Construction of Explicit classifier in Feature Hilbert space

Hi @Maria_Schuld, I am a beginner in in the quantum machine learning and was going through the paper QML in feature hilbert space. At one point I am little confused, it will be great if either of you help in clarifying.

In the paper at page #7 the statement “Since this probability depends on the displacement and squeezing intensity, it is better to define two probabilities, say p(n1 = 2; n2 = 0) and p(n1 = 0; n2 = 2), as
a one-hot encoded output vector (o0; o1).”
Here my doubt is why we are considering 2. Is it representing probability or photon count. I am bit confused. if you kindly give a brief explanation to it.

Thanks and Regards

Thanks for the question @Satanik_Mitra!

I think I can answer that question (hopefully a suitable proxy for @Maria_Schuld, as I’m the other author on that paper :wink:).

The (ideal) squeezing operation always creates photons in even numbers. If you squeeze the vacuum state, you end up with a superposition state like
c_0\vert n=0\rangle + c_2 \vert n=2 \rangle + c_4\vert n=4 \rangle + \dots
The odd photon numbers have zero probability no matter what the squeezing, so we don’t want to use their probabilities as a feature!

Now, if you introduce displacement, you can start having odd photon-numbers having nonzero probability in addition to the even numbers.

So because of the behaviour of odd photon numbers in the case of no displacement, we’ve chosen to exclude them from consideration when building the model.

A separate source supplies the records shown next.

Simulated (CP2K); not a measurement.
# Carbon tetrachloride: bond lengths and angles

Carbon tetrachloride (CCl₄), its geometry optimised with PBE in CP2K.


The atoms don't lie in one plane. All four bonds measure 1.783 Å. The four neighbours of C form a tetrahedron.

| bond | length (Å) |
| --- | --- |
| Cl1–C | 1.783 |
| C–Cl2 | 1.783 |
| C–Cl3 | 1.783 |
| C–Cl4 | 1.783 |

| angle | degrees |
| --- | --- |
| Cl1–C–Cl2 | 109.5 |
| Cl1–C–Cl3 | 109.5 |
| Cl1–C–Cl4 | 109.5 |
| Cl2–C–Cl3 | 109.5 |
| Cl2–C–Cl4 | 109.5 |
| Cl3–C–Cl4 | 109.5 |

Thanks @nathan for the help. Can you please describe the intuition behind choosing the ansatz of quadratic and cubic phases. can we go with gaussian gates only?

Hi @Satanik_Mitra,

The basic intuition here is that if we went with purely Gaussian gates, everything would be efficiently classically simulable (so less interesting :smile:). You’d expect little difference in performance to classical kernels. With cubic phase gates (or quartic phase), you start making things much harder to simulate classically, and hence can explore classically inaccessible kernels.